It’s not an image you’re likely to forget: a zoom-in of peachy-pink lips pinched apart and wedged with a papery cut-out of the bell-shaped head of the carnivorous pitcher plant, Nepenthes alata. This equally suggestive and disturbing composition is one of nearly 60 photographs and collages by Viviane Sassen — currently on display as part of her mid-career survey Hot Mirror at The Hepworth Wakefield — that foreground the Dutch artist and photographer’s tendency to push photography to its limits. The composite photograph Nepenthes alata (titled after the plant) spotlights Sassen’s endlessly experimental approach to image-making and her characteristic ability to combine reality with fantasy.

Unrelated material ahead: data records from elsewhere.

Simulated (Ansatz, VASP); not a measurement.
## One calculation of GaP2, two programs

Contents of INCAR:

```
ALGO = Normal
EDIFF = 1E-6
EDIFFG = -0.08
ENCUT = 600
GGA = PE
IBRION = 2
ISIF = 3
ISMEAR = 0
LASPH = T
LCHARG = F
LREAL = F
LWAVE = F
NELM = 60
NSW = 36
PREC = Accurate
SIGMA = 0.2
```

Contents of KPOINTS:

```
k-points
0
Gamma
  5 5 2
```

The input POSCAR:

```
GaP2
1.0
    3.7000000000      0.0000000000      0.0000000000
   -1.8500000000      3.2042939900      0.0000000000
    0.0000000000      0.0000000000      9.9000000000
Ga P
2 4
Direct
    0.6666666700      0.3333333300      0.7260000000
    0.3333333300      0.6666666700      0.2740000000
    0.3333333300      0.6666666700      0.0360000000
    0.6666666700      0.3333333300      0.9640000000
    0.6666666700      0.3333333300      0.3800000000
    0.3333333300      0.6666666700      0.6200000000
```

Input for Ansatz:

Although Sassen is arguably best known as a fashion photographer, shooting campaigns for the likes of Miu Miu, Stella McCartney and Louis Vuitton, Hot Mirror reveals the surrealistic inspirations and poetic qualities omnipresent in her art photography. These images, which frequently combine photography with collage and painting techniques, warrant more than a quick glance; they compel the viewer to look again and again, to peel off the layers in order to unearth a multitude of artistic references and universal themes packaged in imaginative forms. For example, Yellow Vlei (2014), which pictures a square of amber perspex hovering in the African desert, is intended to be a photographic representation of Kazimir Malevich’s groundbreaking modernist painting, Black Square (1915). For Sassen, the abstract shape — the square — operates as a point of reflection, where fear and longing can be projected. Certainly, abstraction is a common theme in her work: in another image, from her series, Roxane II (with muse and stylist Roxanne Danset), the curvature of a knee is cropped and positioned against an electric blue sky like a mysterious monument.
The surrealist inclination in her work is palpable not only through her deliberate cropping and use of abstract shapes, but also through her tendency to take objects out of context, and warp and make strange the familiarity of the human form. Bodies are slathered in unctuous impasto, limbs are multiplied and nipples are repositioned and repurposed in perplexing re-imaginings of the body and its parts — best seen in her most recent series Of Mud and Lotus (2017). Meanwhile, the egg — an object that famously features in the surrealist works of Man Ray, Salvador Dali and Georges Bataille — pops up in Sassen’s images too, such as in Three Planets (2017), as a form that is both common and strange. The fantastical quality of her work is augmented by a concurrent exhibition of surrealist photographer Lee Miller at The Hepworth also. Both image-makers demonstrate a capacity for unexpected combinations and a purposeful use of light and shadow. Indeed, for Sassen, shadows suggest the complexity of human character — the dark flip-side of the cultivated persona. Throughout her corpus, shadows exist in sharp relief to brightly lit backgrounds and startling, fluorescent colour.
The photographer regards her pictures to be “almost like words” and when placed alongside another image “they create a kind of poem”. Frequently, her photographs can be read as fragments of a larger story — a story that continually changes depending on the ways in which the images are presented. For example, the photograph Coffin — from her early series Flamboya (2004-2008), an ode to her childhood spent in Kenya — depicts a man carrying a crudely carved coffin through a barren landscape. The image encapsulates Sassen’s ability to capture a moment in time devoid of narrative details, but all the more powerful because of it.
Sassen describes her approach to photography as a type of “magical thinking”. This ethos is evident in Hot Mirror — her work is intuitive, multi-layered, and sensual. Sassen’s highly original photography is further contextualised in an accompanying exhibition catalogue published by Prestel, which contains an interview with the artist and an essay by the exhibition’s curator, Eleanor Clayton. Both exhibition and catalogue emphasise the otherworldly, brilliantly-hued and boundary-pushing nature of her work. Never obvious or predictable, Sassen abstracts and cuts through the commonplace to create dazzling images that wink with playfulness and possibility.
Viviane Sassen: Hot Mirror runs through to 7 October at The Hepworth Wakefield. The exhibition catalogue is now available from Prestel.